The IRS released the Taxpayer First Act Report to Congress (January 2021), here. The Report covers considerable ground and, I confess, I have not studied the Report in detail. Much of it seems on quick overview to be aspirational generalities, sprinkled with some specific recommendations. I don’t know if I will really give it a detailed study in the future.
I was pointed to the Report by this practitioner summary of the report: Steve Toscher and Robert S. Horwitz, Time for Another IRS Reorganization (Tax Litigator Blog 1/24/21), here. Here is an excerpt from that article that caught my attention (bold face supplied by JAT):
The Compliance Division will be
reorganized. LB&I, SB/SE, Wage &
Investment, Exempt Organization will all be gone. Instead, there will be Criminal
Investigation, Whistleblower, Exam and Collection. Exam will consolidate all exam operations
that are currently spread among several units and Collection will be
responsible for collection activities from all types of taxpayers (or as the
report puts it, “all taxpayer segments”).
This is a similar structure to the one that existed for over 40 years
before the 1998 restructuring act, i.e., an Examination Division, a Collection
Division and a Criminal Investigation Division.

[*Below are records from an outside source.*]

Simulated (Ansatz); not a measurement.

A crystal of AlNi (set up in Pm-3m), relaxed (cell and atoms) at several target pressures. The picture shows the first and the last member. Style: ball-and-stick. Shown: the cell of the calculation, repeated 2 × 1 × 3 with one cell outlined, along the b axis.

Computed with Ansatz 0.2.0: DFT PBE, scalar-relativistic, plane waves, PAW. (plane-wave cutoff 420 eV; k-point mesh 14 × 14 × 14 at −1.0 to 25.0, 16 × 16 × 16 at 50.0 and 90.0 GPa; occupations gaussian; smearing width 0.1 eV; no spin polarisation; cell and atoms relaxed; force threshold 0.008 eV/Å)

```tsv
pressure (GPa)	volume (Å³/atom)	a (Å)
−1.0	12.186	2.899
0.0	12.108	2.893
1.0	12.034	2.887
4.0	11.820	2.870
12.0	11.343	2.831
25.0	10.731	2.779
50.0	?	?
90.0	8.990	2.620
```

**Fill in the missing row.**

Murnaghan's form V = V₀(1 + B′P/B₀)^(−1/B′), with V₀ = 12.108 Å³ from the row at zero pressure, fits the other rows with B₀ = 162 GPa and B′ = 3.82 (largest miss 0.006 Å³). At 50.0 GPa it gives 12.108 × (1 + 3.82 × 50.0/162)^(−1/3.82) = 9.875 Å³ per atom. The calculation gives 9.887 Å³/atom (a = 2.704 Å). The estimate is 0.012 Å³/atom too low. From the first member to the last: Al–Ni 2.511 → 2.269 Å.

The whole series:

The new “org chart” is here.
I suppose this is like “déjà vu all over again.” (Attributed to Yogi Berra per Wikipedia, here.)
So, one might fairly ask why did the IRS restructure 20 years ago? The answer is politics. Readers wanting that history (or at least my version of that history) can see it in my book, Federal Tax Procedure 2020 (Practitioner Ed.), beginning on p. 34, here.